This is the new normal (more on that in in a minute) so chances are the newer and hipper churches in your town that advertise on the busses (“finally, a church for young professionals!”) — hide their policies. They may even tell the inquiring gay couple, “Of course you’re welcome!” while failing to inform them that, in the eyes of the church, their relationship is something to repent of. The unsuspecting couple enjoys the awesome culturally-current church, falls in love with the people. A year or two later they learn of the polices that discriminate against them — the age-old bait & switch. I have heard such stories over and over from credible witnesses. Often the effects are devastating (more on that too).
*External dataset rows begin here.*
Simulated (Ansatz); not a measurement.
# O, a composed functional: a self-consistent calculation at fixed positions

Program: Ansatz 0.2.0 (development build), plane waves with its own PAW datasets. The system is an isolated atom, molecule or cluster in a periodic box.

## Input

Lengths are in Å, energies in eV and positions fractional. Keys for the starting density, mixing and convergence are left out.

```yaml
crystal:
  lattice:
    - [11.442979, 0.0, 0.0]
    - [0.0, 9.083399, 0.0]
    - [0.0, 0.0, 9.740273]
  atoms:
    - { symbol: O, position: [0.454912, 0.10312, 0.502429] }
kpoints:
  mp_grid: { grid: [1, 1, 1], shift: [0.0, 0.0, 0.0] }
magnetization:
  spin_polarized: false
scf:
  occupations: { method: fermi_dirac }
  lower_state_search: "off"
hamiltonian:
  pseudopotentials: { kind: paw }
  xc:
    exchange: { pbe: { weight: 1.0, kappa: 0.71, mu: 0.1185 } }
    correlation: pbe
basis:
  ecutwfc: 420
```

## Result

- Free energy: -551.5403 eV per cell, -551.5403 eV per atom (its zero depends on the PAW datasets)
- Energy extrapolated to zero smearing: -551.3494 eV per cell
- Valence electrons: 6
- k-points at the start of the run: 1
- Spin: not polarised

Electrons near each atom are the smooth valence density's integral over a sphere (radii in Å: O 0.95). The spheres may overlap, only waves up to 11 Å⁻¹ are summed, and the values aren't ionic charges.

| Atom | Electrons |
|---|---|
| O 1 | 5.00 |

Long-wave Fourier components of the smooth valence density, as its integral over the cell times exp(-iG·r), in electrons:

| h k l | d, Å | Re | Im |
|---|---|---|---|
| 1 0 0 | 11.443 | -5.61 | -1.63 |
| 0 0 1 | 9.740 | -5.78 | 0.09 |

And here’s the thing: the better the church is — with engaging worship, relevant sermons, great kids programming, wonderful outreach — the more likely it is that the church will hide its policies. That means the LGBTQ+ people who come into the church’s spiritual orbit feel more connected when the other shoe drops … and the psychological harm is even greater. So it’s the good churches you have to look out for — not the lame, boring ones.

What happened to make this confusing state of affairs possible?

What had been a growing market share for “evangelical” — the second largest sector of Christianity — started to flatten in the early 1990’s, followed by real decline thereafter. Smart leaders realized they had to attract people despite a growing sense of religious aversion, a reaction to the rise of the Religious Right. Remember, “evangelical” has accrued lots of cultural stink, so many evangelical churches don’t flaunt it on their websites, advertising, etc. (If the church advertising is good it’s probably an evangelical church.)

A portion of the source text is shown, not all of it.